Tag Archives: caves

I think I have been here before.


Even though I spend all of my time in the forest, I feel like I have not explored very much of it. Sometimes I will walk for a long time in one direction, hoping to feel the excitement that comes with treading unexplored territory, but I usually get too scared or intimidated by the immense size of the forest to go very far in any one direction. I end up back in my cave, enjoying its comfortable and familiar damp pointy walls.

In an attempt to challenge myself and explore more of the forest, I recently tried fighting the urge to turn back at the sight of the unfamiliar during one of my brief forest excursions. I walked away from my cave in a direction that was not toward the river or my favorite tree or the very interesting looking rock I like so much. I went in a direction that was unfamiliar, and I just walked.

And I kept walking.

Aimless but attentive, taking in the sights and the sounds of the forest as I went.

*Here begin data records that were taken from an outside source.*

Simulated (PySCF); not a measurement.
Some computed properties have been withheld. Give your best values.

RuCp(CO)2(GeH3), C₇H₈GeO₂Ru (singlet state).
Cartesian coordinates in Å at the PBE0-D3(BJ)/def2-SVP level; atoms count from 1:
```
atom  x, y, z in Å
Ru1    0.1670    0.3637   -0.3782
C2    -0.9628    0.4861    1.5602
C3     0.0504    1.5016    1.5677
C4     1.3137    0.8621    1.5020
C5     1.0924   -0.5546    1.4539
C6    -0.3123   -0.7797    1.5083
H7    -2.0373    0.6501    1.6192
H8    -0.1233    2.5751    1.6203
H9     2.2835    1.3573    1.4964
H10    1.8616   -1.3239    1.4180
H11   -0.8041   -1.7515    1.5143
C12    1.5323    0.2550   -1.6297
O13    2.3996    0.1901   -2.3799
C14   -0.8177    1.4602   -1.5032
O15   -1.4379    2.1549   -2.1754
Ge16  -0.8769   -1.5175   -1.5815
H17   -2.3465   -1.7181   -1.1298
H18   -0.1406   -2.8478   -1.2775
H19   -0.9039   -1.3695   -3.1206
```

The more attention I gave to those sights and sounds, the more I began to feel like everything I was experiencing was very familiar. I walked until the sun was almost ready to retire into the trees past my sight, and I did not feel like I had seen anything new. It was all very lovely, for sure. I do adore the sights and sounds of the forest, no matter how frequently I experience them, but everything felt more familiar than I had anticipated. Usually that far into a walk, I would be ready to run in whatever direction I had come from, but where I went felt safe and known. Especially when I got to a cave. It was a nice cave. It was damp and rocky and comfortable. It had a delicious and soft bed of moss in one corner. Another corner had a fine collection of rabbit skeletons. There were some leaves spread about. It was wonderful. It was familiar.

Was it my cave? It felt like my cave. It smelled and tasted like my cave. I had walked away from my cave, though, so I was confused. What was I supposed to do? I did what came naturally to me: I slept in the cave. When I woke, it still felt like my cave. When I went outside of the cave, it felt like the outside of my cave.

Either I had just walked back to my cave by accident or I had stumbled upon an exact replica of everything I knew. I was not sure which was true, so I licked the pile of moss in the corner and napped a little longer. It felt right, and, really, either way, I felt like I was at home.

I am a bear.

If you would like to try being a bear, why not read some of the bear adventures available on this very site? 

For any questions or comments directed at Bear, feel free to write to him using this email: justasinglebear@gmail.com

You can also now use Tumblr to address questions to Bear. Also, you can find bear photos and such on Bear’s Instagram, and don’t forget to “like” Bear on Facebook.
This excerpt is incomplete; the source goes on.